Top teams to meet in Super Bowl

The New Orleans Saints vs. the Indianapolis Colts is the Super Bowl most Americans wanted to see.

Almost every football fan has ties to a local team, but once you get past those, this is the perfect game.

This is The Game.

NFL executives know that Americans love offense, which is why they often change rules that contribute to scoring and why they are giggling all over themselves about Super Bowl XLIV in Miami on Feb. 7.

It doesn’t get much better than this. You get the No. 1 teams from each conference, and two of the highest scoring offenses in the league. You get a Hall of Fame in waiting quarterback in Peyton Manning, and the quarterback who challenged him for MVP honors in 2009, Drew Brees.

On one side you have Saints receivers Marques Colston, Devery Henderson, Robert Meachem and Jeremy Shockey. On the other you have Dallas Clark, Reggie Wayne, Pierre Garcon and Austin Collie.

Some of them aren’t household names yet, but they will be by next weekend.

There are still a lot of broken hearts in New York, Minnesota and even in Baltimore. The Jets had become this year’s Cinderella team, but coach Rex Ryan’s humor and abrasiveness offended a lot of people.

Minnesota quarterback Brett Favre had become the people’s champion of the older generation, but all these Favre vs. Father Time stories had become nauseating.

We didn’t need to see Favre limping his way to the whirlpool. We didn’t need to see him squinting his eyes or smiling for the camera right before the snap. Those countless shots of his wife in the stands watching Favre getting smacked around like a pinata Sunday night were boring.

Enough already.

Instead, we’ll get some inside stories on how first-year head coach Jim Caldwell handled the Colts after his predecessor, Tony Dungy, left.

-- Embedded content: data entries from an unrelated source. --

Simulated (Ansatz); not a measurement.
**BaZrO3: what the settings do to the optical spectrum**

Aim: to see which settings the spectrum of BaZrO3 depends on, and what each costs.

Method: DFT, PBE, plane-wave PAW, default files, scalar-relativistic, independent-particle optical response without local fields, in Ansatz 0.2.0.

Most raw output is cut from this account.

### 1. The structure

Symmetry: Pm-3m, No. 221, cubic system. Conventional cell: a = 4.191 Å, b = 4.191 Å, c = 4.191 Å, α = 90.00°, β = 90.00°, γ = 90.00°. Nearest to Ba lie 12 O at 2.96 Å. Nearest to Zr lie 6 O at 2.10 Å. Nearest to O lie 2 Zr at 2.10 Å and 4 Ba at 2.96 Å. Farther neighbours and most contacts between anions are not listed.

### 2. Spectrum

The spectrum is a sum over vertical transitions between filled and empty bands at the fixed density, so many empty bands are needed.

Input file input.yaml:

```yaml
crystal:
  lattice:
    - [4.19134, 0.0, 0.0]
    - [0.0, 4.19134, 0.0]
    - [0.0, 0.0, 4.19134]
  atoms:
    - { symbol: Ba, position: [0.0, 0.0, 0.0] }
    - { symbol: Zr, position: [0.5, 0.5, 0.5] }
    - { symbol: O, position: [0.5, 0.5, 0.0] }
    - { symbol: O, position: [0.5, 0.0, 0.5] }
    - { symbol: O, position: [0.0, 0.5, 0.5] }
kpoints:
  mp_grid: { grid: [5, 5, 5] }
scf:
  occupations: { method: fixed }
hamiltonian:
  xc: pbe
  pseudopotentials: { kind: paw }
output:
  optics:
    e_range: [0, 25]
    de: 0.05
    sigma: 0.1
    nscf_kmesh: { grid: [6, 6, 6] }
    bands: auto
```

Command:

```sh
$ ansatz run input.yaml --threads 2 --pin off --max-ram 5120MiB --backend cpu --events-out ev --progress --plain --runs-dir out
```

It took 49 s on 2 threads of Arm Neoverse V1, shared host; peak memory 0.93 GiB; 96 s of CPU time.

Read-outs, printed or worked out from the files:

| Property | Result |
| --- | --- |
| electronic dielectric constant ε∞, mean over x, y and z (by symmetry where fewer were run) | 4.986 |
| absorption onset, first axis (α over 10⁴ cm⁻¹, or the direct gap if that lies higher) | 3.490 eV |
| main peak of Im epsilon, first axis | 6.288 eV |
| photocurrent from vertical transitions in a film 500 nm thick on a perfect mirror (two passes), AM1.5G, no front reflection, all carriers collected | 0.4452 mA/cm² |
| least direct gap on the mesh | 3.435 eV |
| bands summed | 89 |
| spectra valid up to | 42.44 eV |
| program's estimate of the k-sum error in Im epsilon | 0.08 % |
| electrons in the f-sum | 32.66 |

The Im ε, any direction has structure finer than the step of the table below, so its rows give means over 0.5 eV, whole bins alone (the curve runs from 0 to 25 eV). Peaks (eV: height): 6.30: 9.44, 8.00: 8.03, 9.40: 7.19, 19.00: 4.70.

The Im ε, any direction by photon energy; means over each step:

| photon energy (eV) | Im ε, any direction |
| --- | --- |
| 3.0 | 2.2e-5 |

We’ll also get the All-American kid in Manning, who will probably acquire the best quarterback of all-time label if he wins a second championship. It’s hard not to like Manning. He is so efficient and business-like. He’s probably the best player in the NFL right now, and those touch passes he drops in over defensive backs to his receivers are gorgeous.

Even his commercials are good.

The Favre saga had some romance, but is there a better feel good story in the country than the one in New Orleans? A few years ago, we all watched the images of this city and the state of Louisiana being swallowed up by Hurricane Katrina.

New Orleans isn’t all the way back, but it’s rebounding and the Saints have helped to rekindle some hope. Fans chanted “Who Dat, Who Dat,” as gold glitter fell from top of the Superdome, which had become a giant refuge in the days follows Katrina.

If this isn’t America’s team for just a few weeks now, there never really was one.

No player epitomizes the relationship between New Orleans and the Saints more than Brees. He is gritty, tough and has had his own comebacks from several injuries throughout his nine-year career.

Unlike a year ago, there are no Cinderellas here. These were the two best teams with the two best offenses since late July.

It’s a matchup we waited a long time to see.